The Christians in the video plead: "Please help us and save our people that are kidnapped by ISIS."

The video is part of an effort by IDC to raise awareness for Concurrent Resolution 75, which seeks to declare IS' actions in Iraq and Syria against Christians and other religions minorities a genocide.

"Christians and other ethnic and religious minorities have been murdered, subjugated, forced to emigrate and suffered grievous bodily and psychological harm, including sexual enslavement and abuse, inflicted in a deliberate and calculated manner in violation of the laws of their respective nations, the laws of war, laws and treaties forbidding crimes against humanity, and the United Nations Convention on the Prevention and Punishment of the Crime of Genocide, signed at Paris on December 9, 1948," the Resolution reads in part.

It calls on the U.S. government to acknowledge the extent of the atrocities that are being carried out with the specific intent of eradicating entire communities.

The terror group has captured significant territory across Iraq and Syria, where it has established its Islamic Caliphate. It has become infamous for its beheading videos, forced conversions, and human slavery practices that have forced thousands of women and children into sex slavery.

Christian leaders from the region have warned that the refugee crisis has reached "biblical proportions."
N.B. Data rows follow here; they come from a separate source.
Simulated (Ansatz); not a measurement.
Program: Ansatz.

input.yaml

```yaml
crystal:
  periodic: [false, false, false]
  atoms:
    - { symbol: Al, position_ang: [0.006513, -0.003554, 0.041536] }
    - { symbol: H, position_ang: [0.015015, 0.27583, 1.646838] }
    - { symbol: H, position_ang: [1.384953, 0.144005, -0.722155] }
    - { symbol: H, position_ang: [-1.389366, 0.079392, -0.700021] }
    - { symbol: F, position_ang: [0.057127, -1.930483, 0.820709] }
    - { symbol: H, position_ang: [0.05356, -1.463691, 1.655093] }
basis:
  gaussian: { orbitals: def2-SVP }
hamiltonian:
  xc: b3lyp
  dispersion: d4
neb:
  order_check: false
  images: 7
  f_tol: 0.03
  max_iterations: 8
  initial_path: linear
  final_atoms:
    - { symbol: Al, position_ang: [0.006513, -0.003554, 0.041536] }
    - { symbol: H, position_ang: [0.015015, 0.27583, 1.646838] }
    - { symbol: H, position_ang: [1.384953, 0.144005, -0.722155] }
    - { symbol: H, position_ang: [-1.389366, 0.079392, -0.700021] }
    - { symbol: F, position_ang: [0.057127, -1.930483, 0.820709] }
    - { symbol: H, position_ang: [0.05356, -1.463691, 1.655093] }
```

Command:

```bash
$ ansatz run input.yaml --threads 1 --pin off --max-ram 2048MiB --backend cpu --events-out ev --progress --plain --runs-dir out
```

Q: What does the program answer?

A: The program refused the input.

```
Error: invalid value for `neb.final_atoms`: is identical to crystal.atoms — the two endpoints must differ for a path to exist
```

Syriac Patriarch Ignatius Joseph III Younan said that Western countries need to step up and save Christians from the hands of the jihadists.

"We are begging the West to stand for the rights of all citizens in Iraq and Syria," the spiritual leader of the world's 158,000 Syriac Catholics said last month.

"The situation is very devastating and tragic. For Iraq, this has been happening for two generations. For Syria, the war has been taking place for the last three years, with no hope on the horizon for Christians in the area."